Seek Out Tradebook’s Ray Tierney, Give Him A Fist-Bump, and Toss Him A Schlitz!
Bloomberg vs NYSE II – Fist Bump and a Schlitz
A few weeks back, we pointed out an outstanding comment letter written by Bloomberg’s Gary Stone and Ray Tierney III, written in response to NYSE’s intent to a) create a Day ISO and b) start using Add Liquidity Only (ALO) modifiers on limit orders. You can read that September 24th note here.
Just days after the Bloomberg letter was filed with the SEC, NYSE responded. Their comment letter addressed objections raised not only by Bloomberg’s comment letter, but also concerns raised by Haim Bodek in his separate comment letter. Essentially, NYSE’s position is:
– That the order types do promote fair trade, are consistent with Reg NMS Rule 610(d). These order types/modifiers are not Reg NMS concerns. These order types encourage displayed liquidity.

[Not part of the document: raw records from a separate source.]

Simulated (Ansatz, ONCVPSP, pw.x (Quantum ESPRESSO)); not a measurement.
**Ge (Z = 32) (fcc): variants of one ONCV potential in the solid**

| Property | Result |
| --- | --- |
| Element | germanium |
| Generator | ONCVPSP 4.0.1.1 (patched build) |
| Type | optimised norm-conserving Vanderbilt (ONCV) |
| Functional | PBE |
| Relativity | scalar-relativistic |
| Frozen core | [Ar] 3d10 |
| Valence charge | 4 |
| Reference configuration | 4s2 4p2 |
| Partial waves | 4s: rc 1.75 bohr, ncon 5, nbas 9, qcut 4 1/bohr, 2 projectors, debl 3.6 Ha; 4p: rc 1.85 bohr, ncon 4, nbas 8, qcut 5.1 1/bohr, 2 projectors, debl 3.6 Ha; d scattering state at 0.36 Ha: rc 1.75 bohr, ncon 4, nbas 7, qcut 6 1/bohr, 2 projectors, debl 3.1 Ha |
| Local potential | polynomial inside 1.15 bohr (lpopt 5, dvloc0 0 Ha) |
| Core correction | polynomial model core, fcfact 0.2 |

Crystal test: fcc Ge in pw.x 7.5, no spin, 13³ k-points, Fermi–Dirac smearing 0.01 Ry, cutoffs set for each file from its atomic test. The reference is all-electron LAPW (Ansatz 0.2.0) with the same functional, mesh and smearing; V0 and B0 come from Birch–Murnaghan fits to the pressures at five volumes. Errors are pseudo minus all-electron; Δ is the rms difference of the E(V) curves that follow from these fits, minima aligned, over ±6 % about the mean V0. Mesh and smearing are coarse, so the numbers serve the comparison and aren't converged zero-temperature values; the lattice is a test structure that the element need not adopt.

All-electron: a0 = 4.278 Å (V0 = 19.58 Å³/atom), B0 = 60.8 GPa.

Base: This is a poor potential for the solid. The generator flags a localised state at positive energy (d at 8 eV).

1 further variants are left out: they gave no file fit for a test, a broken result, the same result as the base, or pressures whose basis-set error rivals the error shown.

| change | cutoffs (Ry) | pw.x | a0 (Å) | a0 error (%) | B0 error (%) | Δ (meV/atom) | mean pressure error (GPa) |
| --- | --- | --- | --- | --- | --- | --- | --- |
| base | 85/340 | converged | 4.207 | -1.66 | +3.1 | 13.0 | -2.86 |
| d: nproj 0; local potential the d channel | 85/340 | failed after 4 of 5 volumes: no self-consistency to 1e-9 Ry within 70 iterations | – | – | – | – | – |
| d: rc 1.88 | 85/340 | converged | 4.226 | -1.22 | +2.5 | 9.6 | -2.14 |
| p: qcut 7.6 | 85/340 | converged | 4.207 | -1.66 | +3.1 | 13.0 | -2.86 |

– Bloomberg and Bodek bring up great Reg NMS discussion points, but NYSE’s proposal is not the proper forum for them – the review of those letters should be delayed, and their assertions addressed at a later time and in a general forum.
– The order types do not queue-jump as Bodek asserts, and while they could be used to determine existence of a hidden order on NYSE, they can’t be used to ascertain how much is hidden.
– The other exchanges have these order types – it would be unfair to just pick on NYSE.
– The ALO and Day ISO absolutely are Reg NMS concerns. The Day ISO is not a debate point; it violates Reg NMS!
– In 2004 Bloomberg commented to the SEC that Rule 610/611 were unnecessary, and if Bloomberg wanted to talk about removing the ban on locked and crossed markets… then NYSE would be correct in their position that a later and more general forum is better for “market structure issues.” However Bloomberg now is only asking that the SEC be consistent and force NYSE (and other exchanges) to follow the Reg NMS rules implemented by the SEC.
– Bloomberg asks the SEC to provide guidance to the market- to all exchanges using ALO and Day ISO. Bloomberg agrees with NYSE, and reminds them that in the first Bloomberg letter it was stressed that a ruling and guidance should apply to all market centers.
Bloomberg also makes one other point we think is very important. Embedded in all other exchanges’ / market centers’ rationale for allowing Post-only Day ISOs is reasoning that the responsibility for checking the Protected Bid and Offer (PBBO) and satisfying Rule 610/611 is being performed by the participant entering the order. Bloomberg says differently; they contend it would be improper for an exchange to abrogate that responsibility to a trading firm member. They point out that only SRO’s are allowed to “ship and post” in Reg NMS.
“The Commission was quite clear that only SROs could “ship and post” because compliance with Rule 610 is solely an SRO responsibility due to the fact that the SRO is the only entity in the national market that can post a protected quote.”
For what it’s worth, if any of you read Nanex’s (Eric Hunsader) blog even occasionally, this is a point he has very consistently made for years.
Bloomberg’s response to NYSE’s response to Bloomberg’s response to NYSE’s SEC order type proposal for ALO and Day ISO (phew – say that five times quickly!) is well thought out, and expertly documented.
Bloomberg’s positions are correct in our view. We are pleased to see the highly credible Bloomberg Tradebook take leadership in market structure issues. They join the ranks of Morgan Stanley’s Silverman and Patel, and we should collectively thank all of them.
If you happen to bump into Ray Tierney, please be sure to give him a fist-bump and toss him a Schlitz!